Thursday, December 8, 2011

History of La Maison Tropicale


- In 1939, Jean Prouve did a drawing of a facade where many of the same characteristics that were to appear on the final houses delivered to Africa: louvered venetian blinds and a ventilated, dual layered ceiling.

- In 1949, Jean Prouve was commissioned by Paul Herbe to build The first Maison Tropicale, which was prominently exhibited on the banks of the Seine before being disassembled and flown to Niamey, in Niger, where it housed a secondary school headmaster Despite the short time of 5 months needed for the house to be built, the cost of the house is too significant and was called off. The complications of the concrete structure resulted for the house to not be available for occupancy till 3 months after the parts arrived on July 1949.

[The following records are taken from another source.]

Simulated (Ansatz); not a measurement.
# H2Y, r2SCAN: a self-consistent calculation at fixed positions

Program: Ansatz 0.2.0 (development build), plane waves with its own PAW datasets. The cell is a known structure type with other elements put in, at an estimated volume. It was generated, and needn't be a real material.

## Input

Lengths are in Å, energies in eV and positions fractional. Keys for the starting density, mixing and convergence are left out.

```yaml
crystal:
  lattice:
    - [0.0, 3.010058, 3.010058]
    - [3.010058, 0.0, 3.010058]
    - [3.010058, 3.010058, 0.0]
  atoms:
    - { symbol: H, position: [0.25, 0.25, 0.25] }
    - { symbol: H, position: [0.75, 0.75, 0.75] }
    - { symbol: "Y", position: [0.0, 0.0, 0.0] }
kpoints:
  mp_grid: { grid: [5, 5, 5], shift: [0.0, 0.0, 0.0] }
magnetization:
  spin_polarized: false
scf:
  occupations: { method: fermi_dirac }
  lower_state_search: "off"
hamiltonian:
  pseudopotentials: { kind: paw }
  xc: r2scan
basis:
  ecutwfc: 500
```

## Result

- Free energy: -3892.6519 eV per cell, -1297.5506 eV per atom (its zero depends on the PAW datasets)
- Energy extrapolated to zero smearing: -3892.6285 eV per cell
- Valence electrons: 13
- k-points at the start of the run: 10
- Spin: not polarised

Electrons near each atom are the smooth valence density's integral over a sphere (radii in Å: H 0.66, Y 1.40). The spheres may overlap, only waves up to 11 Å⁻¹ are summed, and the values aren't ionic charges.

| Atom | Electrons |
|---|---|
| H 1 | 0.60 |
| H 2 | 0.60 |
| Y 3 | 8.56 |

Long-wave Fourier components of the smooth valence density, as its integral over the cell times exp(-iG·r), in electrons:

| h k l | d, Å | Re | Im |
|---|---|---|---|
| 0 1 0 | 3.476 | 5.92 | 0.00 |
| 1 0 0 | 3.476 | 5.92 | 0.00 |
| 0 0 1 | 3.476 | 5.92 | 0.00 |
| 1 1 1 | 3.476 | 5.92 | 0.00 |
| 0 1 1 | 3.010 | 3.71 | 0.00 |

- The Brazzaville house (1952) was intended as both the Information Bureau for Aluminium Français and the home of its director. the Niamey house was placed on a concrete slab, while the two Brazzaville houses were placed on pilings.

- The smaller one of the Brazzaville houses became an office for the Bureau Régional d’Information de l’Aluminum Français and was partitioned into a Director’s office, a secretary’s office, and a waiting room. The larger one became a residence for the commercial director of Aluminum Français, Jacques Piaget, and was partitioned into a master bedroom plus two smaller bedrooms, a kitchen, and a bathroom.



- Only 3 maison Tropicales were ever shipped to french colonies in africa, and the project ended there because of the high cost of transporting the materials from France to Africa. The three houses were left abandoned until the 1980's.

- The houses in Brazzaville were rediscovered in 1982 by Patrice Bartoli, a former government architect; in the 1990’s, he found out that the owner of the Brazzaville houses planned to tear them down. The three Prouvé tropical houses, still in situ in the Republic of Congo, were found in a severely damaged state due to the civil war and lack of maintenance, riddled with bullet holes.


  

- In 1997, Eric Touchaleaume and Robert Rubin began to devise a "rescue" plan to transport the structures out of the country, as the houses were under the threat of being torn down and sold component by component.

- In 2001, Robert Rubin instigated a rescue operation for one of the buildings in Brazzaville to Paris, where it was erected back.
- André Balazs acquired La Maison Tropicale in June 2007 from Christie's International auction house in New York City.

- In celebration of the first major exhibition of Jean Prouvé's work in the UK at the Design Museum, he has loaned the house for display outside Tate Modern, from February 5th, 2008. It will reside in London until the Spring, whereupon it will find a new home in the Tropics.


- Les Maisons Tropicales are the culmination of twenty years of experimentation by Prouvé into the prefabrication and industrial production of buildings.